On 10 February 2015 the UK tax authority HMRC issued Revenue and Customs Brief 2 (2015) on VAT grouping rules and the Skandia judgment.
Skandia was a US corporation with a branch in Sweden. The branch in Sweden became part of a Swedish VAT group and the Swedish tax authorities treated transactions between the branch and the US parent as taxable transactions. The supplies were taxable because the parent company was outside the VAT group and the branch was within the VAT group, so the supplies were made between two separate persons from a VAT point of view. Skandia disagreed with this treatment and the matter was referred to the European Court of Justice (ECJ).

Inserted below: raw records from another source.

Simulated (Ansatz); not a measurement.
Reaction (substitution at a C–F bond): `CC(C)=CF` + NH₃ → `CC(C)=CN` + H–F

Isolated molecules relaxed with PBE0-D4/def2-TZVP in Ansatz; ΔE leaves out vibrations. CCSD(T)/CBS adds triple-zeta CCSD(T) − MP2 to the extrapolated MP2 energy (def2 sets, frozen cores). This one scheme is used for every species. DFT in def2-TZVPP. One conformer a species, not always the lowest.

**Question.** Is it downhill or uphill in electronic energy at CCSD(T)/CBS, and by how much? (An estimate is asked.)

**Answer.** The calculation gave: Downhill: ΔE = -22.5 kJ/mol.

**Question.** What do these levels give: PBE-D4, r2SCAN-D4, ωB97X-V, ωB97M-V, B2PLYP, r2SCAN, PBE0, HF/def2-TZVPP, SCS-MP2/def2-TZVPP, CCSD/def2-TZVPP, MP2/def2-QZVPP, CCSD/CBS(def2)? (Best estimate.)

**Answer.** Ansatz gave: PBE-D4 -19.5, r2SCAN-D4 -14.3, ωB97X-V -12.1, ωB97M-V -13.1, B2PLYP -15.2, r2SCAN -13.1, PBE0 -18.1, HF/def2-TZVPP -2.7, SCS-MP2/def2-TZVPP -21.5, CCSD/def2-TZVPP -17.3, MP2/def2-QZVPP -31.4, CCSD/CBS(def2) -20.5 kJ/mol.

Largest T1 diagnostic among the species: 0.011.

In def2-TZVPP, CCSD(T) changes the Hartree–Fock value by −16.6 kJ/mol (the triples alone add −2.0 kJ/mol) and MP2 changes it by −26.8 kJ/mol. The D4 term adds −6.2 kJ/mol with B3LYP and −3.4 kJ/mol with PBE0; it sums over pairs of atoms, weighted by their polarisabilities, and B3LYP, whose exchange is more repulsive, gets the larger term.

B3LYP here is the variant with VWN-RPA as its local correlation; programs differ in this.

The ECJ ruled that under the VAT grouping rules in Sweden only the branch located in Sweden could be part of the VAT group. On entering the VAT group the branch had become part of a single taxable person that was different for VAT purposes from the US head office. The provision of information technology services from the head office in the US to the branch in Sweden was therefore a supply made between two different taxable persons and was liable to VAT. The Swedish VAT therefore had to be accounted for by the recipient of the services under the reverse charge mechanism.
UK VAT grouping rules
The UK rules on VAT groups provide that a company must have an establishment in the UK if it is to join a VAT group but if it chooses to become part of the VAT group the whole company is part of that VAT group and not just the establishment in the UK. Consequently services provided by the overseas parent to the UK branch or establishment would not be considered a taxable supply for VAT purposes and would not have VAT consequences.
Consequences of ECJ Skandia decision for the UK
The VAT grouping rule in the UK is not the same type of VAT grouping rule as that considered by the ECJ in the Skandia decision and HMRC does not consider that any changes to the VAT grouping provisions in the UK are required.
UK companies will however need to be aware of the Skandia decision when doing business in countries that have VAT grouping rules similar to Sweden. Where a Swedish branch of a UK company becomes part of a Swedish VAT group, the transactions between the UK parent and the branch in Sweden will be taxable supplies for VAT purposes. This will be the case whether or not the company in the UK is itself part of a UK VAT group. Businesses may therefore need to account for VAT in these situations.
The VAT consequences would therefore be:
- Services provided by a VAT grouped branch in a country with VAT grouping rules similar to those in Sweden to a UK parent would be treated as supplies made in the UK under the place of supply rules and would be subject to the reverse charge mechanism if they are taxable.
- Services supplied by a UK establishment of an overseas company to an overseas VAT-grouped establishment would be treated as supplies made outside the UK under the place of supply rules. They would be taken into account in computing the input tax credit for the UK establishment. If the supplies were of reverse charge services they would need to be reported on the trader’s European Sales Listing of those supplies.
HMRC is to confirm as soon as possible which other EU member states are operating Swedish type VAT grouping rules and update the guidance with this information. The change in VAT treatment will apply to services performed on or after 1 January 2016. The changes could be applied by a business before that date provided that they are applied consistently for all the services and establishments affected.